Industry bodies are keeping up the call for higher energy efficiency standards in the National Construction Code 2022.
Although the NCC 2022 is due to come into effect in September, there has still been no clear signal about whether one of the key changes will be included: the raising of minimum energy efficiency standards for new buildings and major renovations from 6 to 7 NatHERS stars.
An NCC 2022 preview was released last week, but it did not include energy efficiency and condensation management provisions. These are expected to be previewed in August.
As state, territory and federal building ministers prepare to meet in July to discuss these changes, pressure is building to commit to higher standards.
“Australian home energy efficiency currently lags behind international best practice and it rates among the world’s worst performing developed countries, according to the International Energy Efficiency Scorecard,” says Climateworks.

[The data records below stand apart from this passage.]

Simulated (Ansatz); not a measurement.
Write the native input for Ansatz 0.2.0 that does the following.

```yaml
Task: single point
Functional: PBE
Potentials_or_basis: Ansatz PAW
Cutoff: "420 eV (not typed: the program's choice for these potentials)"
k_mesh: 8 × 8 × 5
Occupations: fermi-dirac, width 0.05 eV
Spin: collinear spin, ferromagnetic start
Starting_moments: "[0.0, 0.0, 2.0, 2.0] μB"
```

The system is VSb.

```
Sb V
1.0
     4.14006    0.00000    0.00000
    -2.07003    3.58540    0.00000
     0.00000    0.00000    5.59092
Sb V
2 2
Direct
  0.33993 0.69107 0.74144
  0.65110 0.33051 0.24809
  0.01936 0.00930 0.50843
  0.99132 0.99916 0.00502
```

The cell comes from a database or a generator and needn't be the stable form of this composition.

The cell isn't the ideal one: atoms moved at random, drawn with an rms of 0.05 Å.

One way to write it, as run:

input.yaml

“This means Australians are missing out on safer, more comfortable homes made possible through better insulation and more efficient heating and cooling. As heatwaves and climate-related risks to households become more frequent and severe, failure to upgrade the NCC means risking living in buildings that can’t adequately protect our health.
“Importantly, upgrading the NCC now offers a significant hip pocket benefit too, because it will reduce cost of living for households. For example, Hobart households would save up to $3,050 a year in heating and cooling costs, while in Brisbane, households could save more than $1,600 each year. In total, Australian household energy bills savings add up to more than $20 billion between now and 2050. Implementing these changes urgently will be key: delaying implementation could cost Australians up to $3 billion in bills and network costs in the next three years, as well as the future unnecessary cost of retrofits.”
The potential savings of more efficient homes have also been highlighted by the Climate Council’s report, Tents to Castles: Building energy efficient, cost saving Aussie homes. The report found that living in a 7 star, all-electric house in any capital city in Australia would save occupants on average $450 per year on heating and cooling costs compared to the current building standard of 6 stars.
Climate Council modelling also found that a 7 star all-electric home achieves a 25 per cent reduction in emissions compared to the current minimum standard of a 6 star all-electric home.
As well as recommending a lift to minimum energy efficiency standards in the NCC, the report calls for other measures, including mandatory energy efficiency disclosure at point-of-sale, minimum energy efficiency standards for rental properties, and phasing out gas from all new housing developments by 2025.